RFR: 8164652: c1 port, code patching

Wed Aug 31 16:58:38 UTC 2016

It all looks pretty good.

I now understand how the C1 patching code works, and it's not as bad
as I'd feared.  :-)

I'm think that it'll work on existing ARM processors, given that none
of the copying of code buffers which x86 does is used at all.

For the benefit of onlookers: when we have to patch, say, an
instruction of the form

   mov r2, #nn

but nn is unknown at compilation time, we lay down a stub of the form

stub0:
   movw r2, #0
   movt r2, #0
   nop
   b back

and at the "call site" we do

  b <fixup>
  nop
  nop
back:

Patching code first fixes up the stub:

stub0:
   movw r2, #088
   movt r2, #0
   nop
   b back

and then the call site to jump to the stub:

  b stub0
  nop
  nop
back:

With all of the icache flushing done in the correct order I think this
is OK.

Having said that, I want to sound a note of caution.

There is a compatibility problem in that the architecture
specification says

   ...once the modified instructions are observable, each PE that is
   executing the modified instructions *must* (my emphasis) issue the
   following instruction to ensure execution of the modified
   instructions:

         ISB;         Synchronize fetched instruction stream

But we are not doing that on all PEs.  For strict correctness we
should execute an ISB on every PE after a stub has been written and
before it is executed.  In practice I don't think that it matters
because the instruction cache on the other PEs probably won't already
contain a stale copy of the stub.  But it is possible: with a long
instruction cache it may do if the line has already been fetched for
an adjacent stub.  Without an ISB the PE may not re-fetch its icache
line and may then execute the stale stub code.

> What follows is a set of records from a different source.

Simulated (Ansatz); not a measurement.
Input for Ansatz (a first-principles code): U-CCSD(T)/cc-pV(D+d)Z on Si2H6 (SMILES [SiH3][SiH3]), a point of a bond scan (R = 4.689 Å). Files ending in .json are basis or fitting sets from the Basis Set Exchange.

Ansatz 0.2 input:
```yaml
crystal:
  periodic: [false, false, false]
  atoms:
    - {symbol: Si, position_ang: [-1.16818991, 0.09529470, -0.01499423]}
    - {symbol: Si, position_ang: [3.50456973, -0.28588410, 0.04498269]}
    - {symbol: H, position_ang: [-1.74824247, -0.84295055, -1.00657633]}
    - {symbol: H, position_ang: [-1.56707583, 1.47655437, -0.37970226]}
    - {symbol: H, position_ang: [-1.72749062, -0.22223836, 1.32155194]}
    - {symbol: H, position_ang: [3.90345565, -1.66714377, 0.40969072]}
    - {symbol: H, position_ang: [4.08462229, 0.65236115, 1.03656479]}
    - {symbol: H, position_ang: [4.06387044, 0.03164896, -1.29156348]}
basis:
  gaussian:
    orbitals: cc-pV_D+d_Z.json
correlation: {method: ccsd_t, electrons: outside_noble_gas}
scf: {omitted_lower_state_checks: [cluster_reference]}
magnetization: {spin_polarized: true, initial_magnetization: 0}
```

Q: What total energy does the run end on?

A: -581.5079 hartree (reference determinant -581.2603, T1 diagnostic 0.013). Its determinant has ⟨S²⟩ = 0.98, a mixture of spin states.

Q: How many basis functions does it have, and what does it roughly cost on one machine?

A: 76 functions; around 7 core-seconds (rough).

The patching doesn't need to be done in this way.  It could have been
done as

   b <fixup>
   ldr r2, <constant pool + offset>

and the fixup could have initialized the constant pool entry and then
overwritten the b <fixup> to a NOP .

[ As an aside: I don't think that the trampolines on AArch64 are
vulnerable in the same way because the stubs are of the form

   ldr r2, data0
   b r2
data0:
   xword 0

the patching code does not modify an instruction except for the branch
at the call site, so it is legal.  Having said that, perhaps we need
an acquiring load in this AArch64 stub instead of a simple LDR. ]

Andrew.